I have a keen interest in learining SAS for work purposes. May seem like a grossly genertic question, but I wanted to get a feel for how I can use SAS to source, manipulate and work with transaction and other types of customer data?. I would like to analyze my customers transaction records for a type of product I have sold them, and compare usage of that product compared to other customers I have not had any contact with. Be great to understand the versatility of SAS compared to R to start investigating my central question. 

 

The sourcing will be conducted from an oracle database, but I may need to aggregate data, account for duplicates etc. Any ideas on other potential issues routinely encounted with data of this type?. 

 

Thanks in advance!. 

 

 

2 REPLIES 2
PatrickHall
Obsidian | Level 7

Hi,

 

In reference to the comparison with R: One is not better than the other - though people attempt to compare them all the time - they are simply very different technologies. SAS is a full-stack system of proprietary software products meant to help organizations access, manage, and analyze data and to deploy the results of the analysis into operational, enterprise computer systems. R is a very popular and useful open source langauge, geared primarily toward manipulating and analyzing data and presenting results.

 

1.) SAS offers numerous data management packages across data integration, data quality, database and Hadoop integration, data governance and more: http://www.sas.com/en_us/software/data-management.html

 

2.) I am not a data management expert but I think you are asking for straightfoward functionality that would be available in Base SAS (a SAS language-based data manipulation and analysis package) and SAS Access to Oracle.

 

Base SAS: http://www.sas.com/en_us/software/base-sas.html

(You can try out Base SAS in the free SAS University Edition: http://www.sas.com/en_us/software/university-edition.html)

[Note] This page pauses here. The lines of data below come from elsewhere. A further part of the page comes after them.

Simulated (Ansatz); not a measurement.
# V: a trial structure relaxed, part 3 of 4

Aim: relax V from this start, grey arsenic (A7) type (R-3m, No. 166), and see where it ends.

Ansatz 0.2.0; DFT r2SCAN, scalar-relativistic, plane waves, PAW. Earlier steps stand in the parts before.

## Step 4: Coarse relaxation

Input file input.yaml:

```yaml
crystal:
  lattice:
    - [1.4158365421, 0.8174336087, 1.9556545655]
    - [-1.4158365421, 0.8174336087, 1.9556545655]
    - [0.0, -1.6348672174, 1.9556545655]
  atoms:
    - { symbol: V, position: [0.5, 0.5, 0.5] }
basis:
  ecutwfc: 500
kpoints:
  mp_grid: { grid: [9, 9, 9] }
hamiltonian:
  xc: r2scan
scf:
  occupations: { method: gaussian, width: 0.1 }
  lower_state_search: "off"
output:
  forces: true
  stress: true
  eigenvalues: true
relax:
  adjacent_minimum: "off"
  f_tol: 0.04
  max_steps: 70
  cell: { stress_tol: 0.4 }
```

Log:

SAS Access to Oracle: https://support.sas.com/documentation/cdl/en/acreldb/68028/HTML/default/viewer.htm#titlepage.htm

 

If you are thinking of using SAS on a single laptop or workstation (as opposed to an enterprise install that could entail multiple servers, clients, databases and grids or clusters of machines), the traditional advantages of SAS are:

  • Highly optimized data access to and from Oracle
  • Ability to execute SQL code in the Oracle database from your SAS session (SAS PROC SQL: http://support.sas.com/documentation/cdl/en/sqlproc/69049/PDF/default/sqlproc.pdf
  • Disk-enabled memory management: SAS holds data on disk until it is needed in-memory, allowing you to work with much larger data sets than RAM alone would allow
  • Combining database-like data managment tools with analysis tools in the same client.

I think the main drawback is if you find you need another package, you can't just download it. You, your company, or your University typically has to purchase the additional package.

 

HTH.

 

 

 

 

 

 

 

 

Mega_1A_1234
Calcite | Level 5

Thanks so much for the great reply!.